If anyone has earned the credibility to justify revisiting a sales tax increase in Cook County, it's Toni Preckwinkle. In almost five years at the helm of the county board, Preckwinkle has done more to bring discipline and respect to Cook County government than anyone in the past two decades. She's wrestled with members of her own party, county department heads and countless special interests to bring a measure of control to a body defined by bloat and unbridled spending.

But, as Cook County Commissioner Timothy Schneider observed this week in an interview with the Daily Herald editorial board, the county still has far to go. Considering that, and considering the devastating effects we saw in the first iteration of a one-penny sales tax increase, a return to that mechanism for Cook County is not justifiable even for Preckwinkle.

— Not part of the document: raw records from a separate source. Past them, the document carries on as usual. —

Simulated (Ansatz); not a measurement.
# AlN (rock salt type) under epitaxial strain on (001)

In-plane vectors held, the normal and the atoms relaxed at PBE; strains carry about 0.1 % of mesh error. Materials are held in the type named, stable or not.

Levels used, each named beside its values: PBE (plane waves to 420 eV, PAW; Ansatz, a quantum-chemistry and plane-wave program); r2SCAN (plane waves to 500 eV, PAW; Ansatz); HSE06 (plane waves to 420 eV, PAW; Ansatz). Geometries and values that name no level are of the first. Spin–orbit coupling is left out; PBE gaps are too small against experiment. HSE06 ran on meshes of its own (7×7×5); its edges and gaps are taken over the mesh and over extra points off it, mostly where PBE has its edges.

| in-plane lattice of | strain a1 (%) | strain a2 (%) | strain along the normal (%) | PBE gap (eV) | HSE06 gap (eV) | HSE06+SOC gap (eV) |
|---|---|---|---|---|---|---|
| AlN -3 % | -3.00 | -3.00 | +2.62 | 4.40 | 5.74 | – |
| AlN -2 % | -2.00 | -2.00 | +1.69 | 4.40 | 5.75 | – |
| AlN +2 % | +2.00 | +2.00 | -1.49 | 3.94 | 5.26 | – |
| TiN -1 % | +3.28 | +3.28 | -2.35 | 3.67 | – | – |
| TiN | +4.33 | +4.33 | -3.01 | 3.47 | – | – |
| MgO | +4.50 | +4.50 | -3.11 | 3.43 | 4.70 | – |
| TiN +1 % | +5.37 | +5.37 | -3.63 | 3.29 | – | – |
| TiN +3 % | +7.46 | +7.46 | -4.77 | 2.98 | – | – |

That's not to dismiss lightly what she and many county department heads have accomplished. It cannot be pleasant to manage operations in an era of constant annual decline - as most residents and businesses in the suburbs can readily attest.

And, facing up to its pending pension crisis, the county and its employee groups produced reform legislation that is promising and productive, another difficult task.

Even so, a sales tax increase is not the answer for systemic problems that continue to plague Cook County government.

Border suburbs know all too well the potential impact of a sales tax increase. When the Todd Stroger version was in place, businesses watched helplessly as consumers crossed to neighboring counties to make purchases - especially for big-ticket items like furniture, appliances and cars. Mayors in Elk Grove Village, Schaumburg, Hoffman Estates and other suburbs, many with sales taxes of their own, already are running the numbers on the effects of a renewed county increase, with Elk Grove Village's Craig Johnson estimating his town, for one, could lose nearly $1 million a year.

It is particularly galling that the county's ability to manage its pension crisis has become caught up in the partisan scramble over a state budget. Preckwinkle has said she'll back down, at least somewhat, on the state income tax if the legislature passes the county's plan for solving its pension crisis. But Gov. Bruce Rauner is effectively holding up a vote on the legislation, which would likely attract strong bipartisan support, unless Preckwinkle gets behind his Turnaround Agenda. That maneuver, which essentially finds the state dictating terms of a solution to a problem that belongs solely to Cook County, smacks of the you-scratch-my-back-I'll-scratch-yours politics Illinois ought to be eliminating.

But it shouldn't have to get that far. County board members know that there is still lots of room for consolidation, elimination of redundancies and spending control. The arguments against a sales tax increase are plentiful and varied, but until these structural issues are addressed and every possible efficiency is undertaken, we shouldn't even be discussing the issue.